Files

144 lines
4.0 KiB
Markdown

# Key Performance Indicators (KPIs) for Calminer
## Overview
This document defines the key performance indicators (KPIs) that Calminer tracks to ensure system scalability, reliability, and optimal user experience as specified in FR-006.
## KPI Categories
### Application Performance Metrics
#### Response Time
- **Metric**: HTTP request duration (95th percentile)
- **Target**: < 500ms for API endpoints, < 2s for UI pages
- **Collection**: Automatic via MetricsMiddleware
- **Alert Threshold**: > 1s (API), > 5s (UI)
#### Error Rate
- **Metric**: HTTP error responses (4xx/5xx) as percentage of total requests
- **Target**: < 1% overall, < 0.1% for 5xx errors
- **Collection**: Automatic via MetricsMiddleware
- **Alert Threshold**: > 5% (4xx), > 0.5% (5xx)
#### Throughput
- **Metric**: Requests per second (RPS)
- **Target**: > 100 RPS sustained
- **Collection**: Automatic via MetricsMiddleware
- **Alert Threshold**: < 10 RPS sustained
### Data Processing Metrics
#### Import/Export Duration
- **Metric**: Time to complete import/export operations
- **Target**: < 30s for small datasets (< 10k rows), < 5min for large datasets
- **Collection**: Via monitoring.metrics.observe_import/observe_export
- **Alert Threshold**: > 10min for any operation
#### Data Volume
- **Metric**: Rows processed per operation
- **Target**: Support up to 100k rows per import/export
- **Collection**: Via import/export service instrumentation
- **Alert Threshold**: Operations failing on > 10k rows
### System Resource Metrics
#### Database Connections
- **Metric**: Active database connections
- **Target**: < 80% of max connections
- **Collection**: Prometheus gauge (DB_CONNECTIONS)
- **Alert Threshold**: > 90% of max connections
#### Memory Usage
- **Metric**: Application memory consumption
- **Target**: < 512MB per worker
- **Collection**: Container metrics (Kubernetes/Docker)
- **Alert Threshold**: > 1GB per worker
#### CPU Usage
- **Metric**: Application CPU utilization
- **Target**: < 70% sustained
- **Collection**: Container metrics (Kubernetes/Docker)
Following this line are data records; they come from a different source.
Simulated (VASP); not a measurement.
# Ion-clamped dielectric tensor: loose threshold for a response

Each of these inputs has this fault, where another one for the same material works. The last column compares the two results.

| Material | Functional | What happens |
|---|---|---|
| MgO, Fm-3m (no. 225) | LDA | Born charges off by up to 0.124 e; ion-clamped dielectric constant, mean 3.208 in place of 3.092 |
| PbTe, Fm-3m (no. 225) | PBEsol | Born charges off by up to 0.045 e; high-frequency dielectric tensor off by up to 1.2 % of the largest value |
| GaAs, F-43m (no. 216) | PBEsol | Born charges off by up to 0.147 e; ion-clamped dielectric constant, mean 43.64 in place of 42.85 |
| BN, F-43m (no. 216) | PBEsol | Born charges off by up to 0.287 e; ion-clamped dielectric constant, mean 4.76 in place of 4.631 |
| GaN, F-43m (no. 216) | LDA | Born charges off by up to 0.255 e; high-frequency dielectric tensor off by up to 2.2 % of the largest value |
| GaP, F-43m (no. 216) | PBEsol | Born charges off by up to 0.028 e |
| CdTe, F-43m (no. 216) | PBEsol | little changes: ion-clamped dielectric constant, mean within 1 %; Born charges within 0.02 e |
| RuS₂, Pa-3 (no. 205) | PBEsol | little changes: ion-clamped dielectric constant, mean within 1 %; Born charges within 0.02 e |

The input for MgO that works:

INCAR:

- **Alert Threshold**: > 85% sustained
### User Experience Metrics
#### Concurrent Users
- **Metric**: Active user sessions
- **Target**: Support 100+ concurrent users
- **Collection**: Session tracking via AuthSessionMiddleware
- **Alert Threshold**: > 200 concurrent users (capacity planning)
#### Session Duration
- **Metric**: Average user session length
- **Target**: 10-30 minutes typical
- **Collection**: Session tracking
- **Alert Threshold**: < 1 minute average (usability issue)
### Business Metrics
#### Project/Scenario Operations
- **Metric**: Projects/scenarios created per hour
- **Target**: 50+ operations per hour
- **Collection**: Repository operation logging
- **Alert Threshold**: < 5 operations per hour (adoption issue)
#### Simulation Performance
- **Metric**: Monte Carlo simulation completion time
- **Target**: < 10s for typical scenarios
- **Collection**: Simulation service instrumentation
- **Alert Threshold**: > 60s for any simulation
## Monitoring Implementation
### Data Collection
- **HTTP Metrics**: Automatic collection via MetricsMiddleware
- **Business Metrics**: Service-level instrumentation
- **System Metrics**: Container orchestration (Kubernetes)
- **Storage**: performance_metrics table + Prometheus
### Alerting
- **Response Time**: P95 > 1s for 5 minutes
- **Error Rate**: > 5% for 10 minutes
- **Resource Usage**: > 90% for 15 minutes
- **Data Processing**: Failures > 3 in 1 hour
### Dashboards
- **Real-time**: Current performance via /metrics endpoint
- **Historical**: Aggregated metrics via /performance endpoint
- **Health**: Detailed health checks via /health endpoint
## Scaling Guidelines
### Horizontal Scaling Triggers
- CPU > 70% sustained
- Memory > 80% sustained
- RPS > 80% of target
### Vertical Scaling Triggers
- Memory > 90% sustained
- Database connections > 80%
### Auto-scaling Configuration
- Min replicas: 2
- Max replicas: 10
- Scale up: CPU > 70% for 5 minutes
- Scale down: CPU < 30% for 10 minutes